Headline

GHSA-9493-h29p-rfm2: runc container escape via "masked path" abuse due to mount race conditions

Impact

The OCI runtime specification has a maskedPaths feature that allows for files or directories to be “masked” by placing a mount on top of them to conceal their contents. This is primarily intended to protect against privileged users in non-user-namespaced from being able to write to files or access directories that would either provide sensitive information about the host to containers or allow containers to perform destructive or other privileged operations on the host (examples include /proc/kcore, /proc/timer_list, /proc/acpi, and /proc/keys).

maskedPaths can be used to either mask a directory or a file – directories are masked using a new read-only tmpfs instance that is mounted on top of the masked path, while files are masked by bind-mounting the container’s /dev/null on top of the masked path.

In all known versions of runc, when using the container’s /dev/null to mask files, runc would not perform sufficient verification that the source of the bind-mount (i.e., the container’s /dev/null) was actually a real /dev/null inode. While /dev/null is usually created by runc when doing container creation, it is possible for an attacker to create a /dev/null or modify the /dev/null inode created by runc through race conditions with other containers sharing mounts (runc has also verified this attack is possible to exploit using a standard Dockerfile with docker buildx build as that also permits triggering parallel execution of containers with custom shared mounts configured).

This could lead to two separate issues:

Attack 1: Arbitrary Mount Gadget (leading to Host Information Disclosure, Host Denial of Service, or Container Escape)
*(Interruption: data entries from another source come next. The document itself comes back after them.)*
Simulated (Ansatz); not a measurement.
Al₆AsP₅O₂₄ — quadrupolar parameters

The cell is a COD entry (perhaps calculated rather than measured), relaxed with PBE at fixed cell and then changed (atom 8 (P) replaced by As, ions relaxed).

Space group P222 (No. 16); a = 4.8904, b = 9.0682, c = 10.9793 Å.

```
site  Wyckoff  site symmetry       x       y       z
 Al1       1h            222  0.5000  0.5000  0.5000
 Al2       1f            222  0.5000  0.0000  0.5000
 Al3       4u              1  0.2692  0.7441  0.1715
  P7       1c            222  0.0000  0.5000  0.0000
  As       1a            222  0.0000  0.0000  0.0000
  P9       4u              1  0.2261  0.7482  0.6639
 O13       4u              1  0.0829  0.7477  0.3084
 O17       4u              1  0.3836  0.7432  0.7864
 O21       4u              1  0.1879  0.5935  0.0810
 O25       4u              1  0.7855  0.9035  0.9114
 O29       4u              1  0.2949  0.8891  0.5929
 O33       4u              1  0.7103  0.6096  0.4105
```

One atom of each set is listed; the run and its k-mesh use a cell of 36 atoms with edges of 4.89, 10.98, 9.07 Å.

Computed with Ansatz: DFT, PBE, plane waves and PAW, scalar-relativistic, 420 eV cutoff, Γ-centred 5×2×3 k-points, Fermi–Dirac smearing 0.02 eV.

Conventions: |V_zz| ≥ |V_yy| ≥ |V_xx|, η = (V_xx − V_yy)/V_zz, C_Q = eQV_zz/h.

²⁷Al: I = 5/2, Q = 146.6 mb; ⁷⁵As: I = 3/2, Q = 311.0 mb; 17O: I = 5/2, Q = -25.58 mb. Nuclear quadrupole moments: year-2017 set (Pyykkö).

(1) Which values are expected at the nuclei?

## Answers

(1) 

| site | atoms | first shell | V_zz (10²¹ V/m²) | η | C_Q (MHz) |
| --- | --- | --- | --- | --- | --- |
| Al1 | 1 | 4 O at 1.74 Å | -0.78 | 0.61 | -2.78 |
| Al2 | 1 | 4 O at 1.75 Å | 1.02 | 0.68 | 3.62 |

By replacing /dev/null with a symlink to an attacker-controlled path, an attacker could cause runc to bind-mount an arbitrary source path to a path inside the container. This could lead to:

Host Denial of Service: By bind-mounting files such as /proc/sysrq-trigger, the attacker can gain access to a read-write version of files which can be destructive to write to (/proc/sysrq-trigger would allow an attacker to trigger a kernel panic, shutting down the machine, or causing the machine to freeze without rebooting).
Container Escape: By bind-mounting /proc/sys/kernel/core_pattern, the attacker can reconfigure a coredump helper – as kernel upcalls are not namespaced, the configured binary (which could be a container binary or a host binary with a malicious command-line) will run with full privileges on the host system. Thus, the attacker can simply trigger a coredump and gain complete root privileges over the host.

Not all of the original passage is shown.